Special to the Ledger
The story of Anne Frank and her family is among the most iconic in Holocaust history. Most people learn about the young victim of Nazi terror from her diary, published in 1947 and the staple of many American middle- and high-school curricula.
As a childhood friend and stepsister of Anne Frank, Eva Geiringer Schloss knows the story up close, and has dedicated her life’s work to keeping its legacy alive. The co-founder and trustee of the London-based Anne Frank Trust UK will speak in Milford on Nov. 2 to support the $1.5 million reconstruction of the historic Hebrew Congregation of Woodmont synagogue, which was badly damaged by a 2012 fire.
A native of Vienna, Austria, Eva Geiringer fled from the Nazis to Belgium and then Amsterdam in 1938 with her parents, Erich and Fritzi, and brother Heinz. The family lived at Merwedeplein 46, opposite the Franks. Heinz Geiringer, like Anne Frank’s sister, Margot, received a summons in July 1942 to report for transport to a labor camp in Germany. The Geiringers went into hiding, betrayed in May 1944 by a Dutch nurse and sent to Auschwitz, where Heinz died; Erich died on a death march. Fritzi and Eva, liberated in Auschwitz, returned to Amsterdam in June 1945 in the same transport as Otto Frank, who had lost his wife Edith and daughters Margot and Anne.
Otto and Fritzi married in 1953 and settled in Basel, Switzerland. Eva moved to London to pursue a career as a professional photographer and married Zvi Schloss, a German Jew who had survived the war with his family in Palestine.
Author of Eva’s Story and After Auschwitz, which chronicle her Holocaust experiences, Schloss is also the subject of And Then They Came for Me: Remembering the World of Anne Frank, a 1999 play by James Still. In 2012, she was awarded a Member of the Order of the British Empire by Queen Elizabeth.

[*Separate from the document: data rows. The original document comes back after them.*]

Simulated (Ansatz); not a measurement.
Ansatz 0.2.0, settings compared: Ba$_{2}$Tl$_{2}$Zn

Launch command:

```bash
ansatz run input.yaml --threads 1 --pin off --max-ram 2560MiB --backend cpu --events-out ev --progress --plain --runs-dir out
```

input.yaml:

Rabbi Schneur Wilhelm, spiritual leader and director of the Hebrew Congregation of Woodmont-Chabad Jewish Center of Milford, calls Schloss’s visit to Milford “an historic event.”
“Everyone knows about Anne Frank and has read her diary,” he says. “This is an opportunity for everyone to hear her stepsister’s personal account. It doesn’t happen very often that there’s someone with such a close personal connection to Anne Frank whom you can hear speak in person.”